'Soviet Chic' Restaurant Favoured By KGB Spies Reopens In Moscow
'Soviet Chic' Restaurant Favoured By KGB Spies Reopens In Moscow
Moscow's Aragvi restaurant, once the legendary haunt of KGB spies and cosmonauts, has reopened with its Soviet-era grandeur restored.

Moscow's Aragvi restaurant, once the legendary haunt of KGB spies and cosmonauts, has reopened with its Soviet-era grandeur restored.

The high-end eatery on the main Tverskaya street, which opened in 1938 at the height of Stalin's purges, has relaunched under the same name after a $20 million (17 million euros) restoration.

The restaurant opened on the initiative of Stalin's notorious security chief Lavrenty Beria for the use of officials from his NKVD agency, the Soviet secret service later renamed the KGB.

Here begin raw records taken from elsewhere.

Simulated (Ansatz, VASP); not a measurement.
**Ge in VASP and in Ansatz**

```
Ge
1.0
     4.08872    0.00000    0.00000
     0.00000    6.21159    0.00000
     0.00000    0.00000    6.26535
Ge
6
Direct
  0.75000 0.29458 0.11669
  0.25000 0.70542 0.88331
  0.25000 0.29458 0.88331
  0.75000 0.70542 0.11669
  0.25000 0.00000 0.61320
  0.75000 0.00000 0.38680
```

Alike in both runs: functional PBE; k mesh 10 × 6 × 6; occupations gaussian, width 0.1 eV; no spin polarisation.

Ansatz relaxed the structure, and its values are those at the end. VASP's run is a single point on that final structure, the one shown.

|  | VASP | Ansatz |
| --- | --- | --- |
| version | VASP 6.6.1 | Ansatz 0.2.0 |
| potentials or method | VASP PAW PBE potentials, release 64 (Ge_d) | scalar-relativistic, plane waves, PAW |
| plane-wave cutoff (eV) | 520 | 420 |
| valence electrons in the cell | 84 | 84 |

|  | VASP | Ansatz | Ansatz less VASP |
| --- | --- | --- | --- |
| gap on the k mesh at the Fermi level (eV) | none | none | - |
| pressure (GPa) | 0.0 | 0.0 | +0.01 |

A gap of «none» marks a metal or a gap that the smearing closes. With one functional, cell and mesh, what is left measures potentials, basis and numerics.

It grew popular with other officials and later in the 1960s under Nikita Khrushchev, in the so-called "Thaw" period when censorship and repression eased, lured a more bohemian crowd of artists and actors.

Aragvi was immortalised in Soviet literature and featured in films, although its sky-high prices made it accessible only to a tiny elite.

Diners had to pay a tenth of the average monthly wage for the privilege of eating alongside artists, cosmonauts, filmmakers and chess champions.

"In the Soviet Union, dropping a mention of the famous Aragvi chicken -- which was grilled with nuts and garlic -- gained you entry into the creme de la creme of society," said one former diner, Nelli Maximova, an 83-year-old retired translator.

"And it was really delicious, their chicken."

In 1943, poet Sergei Mikhalkov was in the restaurant when he came up with the idea of writing the lyrics for the new Soviet national anthem, praising Stalin for inspiring "great deeds."

After the fall of the Soviet Union in 1991, the state-owned restaurant was privatised and changed hands several times, but it rapidly lost its cachet and finally closed down in 2003.

Its new owners, Tashir group and Gor Nakhapetyan, who previously led the Troika Dialog investment group, have spent more than $20 million restoring the restaurant, saying they want to revive a Soviet legend.

"Of course we wanted to revive nostalgia for a bygone era," Nakhapetian, who grew up in ex-Soviet Armenia, told AFP.

The new menu includes the classic Georgian dishes that made its reputation such as khinkali (dumplings full of meat and bouillon) and khachapuri, bread topped with cheese, as well as non-Georgian specialities such as borscht and Black Sea herring pate.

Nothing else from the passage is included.